Page 1 of 1

Detecting a zero length characters in Oxygen Editor!

Posted: Wed Dec 11, 2019 6:24 pm
by mu258770
Hi team,

We are using Oxygen XML Author 20.1 Eclipse plugin version.

We have a query that we need to identify if there is any zero-length character is present in the opened topic/map.

For example, if we copy some content from some other editor to Oxygen, there can be sometimes the zero-length character (ex:- ​) gets inserted but will not be shown in the editor as UTF-8 will not be able to show. But this can be seen if we convert the content to ANSI in notepad++.

Is there a way to detect these characters in Oxygen and either to remove or at least show a warning to the user when these are detected. May be a schematron warning?

Please suggest.

Regards,
Shabeer

Re: Detecting a zero length characters in Oxygen Editor!

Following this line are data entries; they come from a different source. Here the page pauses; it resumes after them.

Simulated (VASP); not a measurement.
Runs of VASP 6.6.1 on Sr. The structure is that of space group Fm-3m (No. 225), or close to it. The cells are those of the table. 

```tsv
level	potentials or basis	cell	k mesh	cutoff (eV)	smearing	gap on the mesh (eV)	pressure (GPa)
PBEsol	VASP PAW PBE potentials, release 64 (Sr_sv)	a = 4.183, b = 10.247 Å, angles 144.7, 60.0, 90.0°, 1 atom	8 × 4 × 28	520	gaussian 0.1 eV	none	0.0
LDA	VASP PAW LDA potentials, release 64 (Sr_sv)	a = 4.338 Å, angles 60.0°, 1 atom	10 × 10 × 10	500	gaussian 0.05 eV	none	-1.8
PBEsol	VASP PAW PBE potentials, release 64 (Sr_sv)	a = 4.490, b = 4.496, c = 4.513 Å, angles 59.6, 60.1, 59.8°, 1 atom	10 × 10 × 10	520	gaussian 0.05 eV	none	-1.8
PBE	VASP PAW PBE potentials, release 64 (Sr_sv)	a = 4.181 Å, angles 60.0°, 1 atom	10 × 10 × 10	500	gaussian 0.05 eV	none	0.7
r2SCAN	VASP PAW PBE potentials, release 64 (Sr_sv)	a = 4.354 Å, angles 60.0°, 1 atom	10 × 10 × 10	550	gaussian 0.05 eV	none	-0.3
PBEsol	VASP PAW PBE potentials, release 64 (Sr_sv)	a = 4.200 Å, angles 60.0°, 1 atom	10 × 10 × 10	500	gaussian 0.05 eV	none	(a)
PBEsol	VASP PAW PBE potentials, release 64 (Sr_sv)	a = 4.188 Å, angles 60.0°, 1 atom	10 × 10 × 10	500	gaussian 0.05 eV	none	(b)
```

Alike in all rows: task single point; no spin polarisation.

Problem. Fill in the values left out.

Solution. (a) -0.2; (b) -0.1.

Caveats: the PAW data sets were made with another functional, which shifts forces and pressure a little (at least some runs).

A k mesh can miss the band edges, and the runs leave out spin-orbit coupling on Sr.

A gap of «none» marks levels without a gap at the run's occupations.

Posted: Thu Dec 12, 2019 11:38 am
by tavy
Hello Shabeer,

You can create a Schematron that will detect and show you an waning when a zero-length character is detected. You can also have some quick fix actions that will replace the character with space for example, or will delete the character. The Schematron can look something like this:

Code: Select all

<?xml version="1.0" encoding="UTF-8"?>
<sch:schema xmlns:sch="http://purl.oclc.org/dsdl/schematron" queryBinding="xslt3"
    xmlns:sqf="http://www.schematron-quickfix.com/validator/process">
 <sch:pattern>
     <sch:rule context="text()">
         <sch:report test="matches(., '&#8203;')" sqf:fix="replace delete" role="warn">
            The text contains zero-length characters
         </sch:report>
         
         <sqf:fix id="replace">
             <sqf:description>
                 <sqf:title>Replace the zero-length characters with a space</sqf:title>
             </sqf:description>
             <sqf:stringReplace regex="&#8203;" select="' '"/>
         </sqf:fix>
         
         <sqf:fix id="delete">
             <sqf:description>
                 <sqf:title>Delete the zero-length characters</sqf:title>
             </sqf:description>
             <sqf:stringReplace regex="&#8203;"/>
         </sqf:fix>
     </sch:rule>
 </sch:pattern>   
</sch:schema>
Best Regards,
Octavian

Re: Detecting a zero length characters in Oxygen Editor!

Posted: Fri Dec 13, 2019 2:38 pm
by mu258770
Hi Octavian.

That works good! Thank you.

One more thing, is it possible to check for any characters above 7F (basically accepting only US-ASCII), and removing all occurrences of these? Or do we need to specify the exact matching character only as in your response?

Regards,
Shabeer

Re: Detecting a zero length characters in Oxygen Editor!

Posted: Fri Dec 13, 2019 5:51 pm
by tavy
Hello Shabeer,

You can define also a range of characters that are not allowed. You can have also a quick fix that will remove all not allowed characters from the document. I think in this case the Schematron must look something like this:

Code: Select all

<?xml version="1.0" encoding="UTF-8"?>
<sch:schema xmlns:sch="http://purl.oclc.org/dsdl/schematron" queryBinding="xslt3"
    xmlns:sqf="http://www.schematron-quickfix.com/validator/process">
 <sch:pattern>
     <sch:rule context="text()">
         <sch:report test="matches(., '[&#127;-&#65533;]')" sqf:fix="delete deleteAll" role="warn">
            The text contains not allowed character characters
         </sch:report>
         
         <sqf:fix id="delete">
             <sqf:description>
                 <sqf:title>Delete not allowed characters from current text</sqf:title>
             </sqf:description>
             <sqf:stringReplace regex="[&#127;-&#65533;]"/>
         </sqf:fix>
         
         <sqf:fix id="deleteAll">
             <sqf:description>
                 <sqf:title>Delete all not allowed characters from document</sqf:title>
             </sqf:description>
             <sqf:stringReplace match="//text()" regex="[&#127;-&#65533;]"/>
         </sqf:fix>
     </sch:rule>
 </sch:pattern>   
</sch:schema>
Best Regards,
Octavian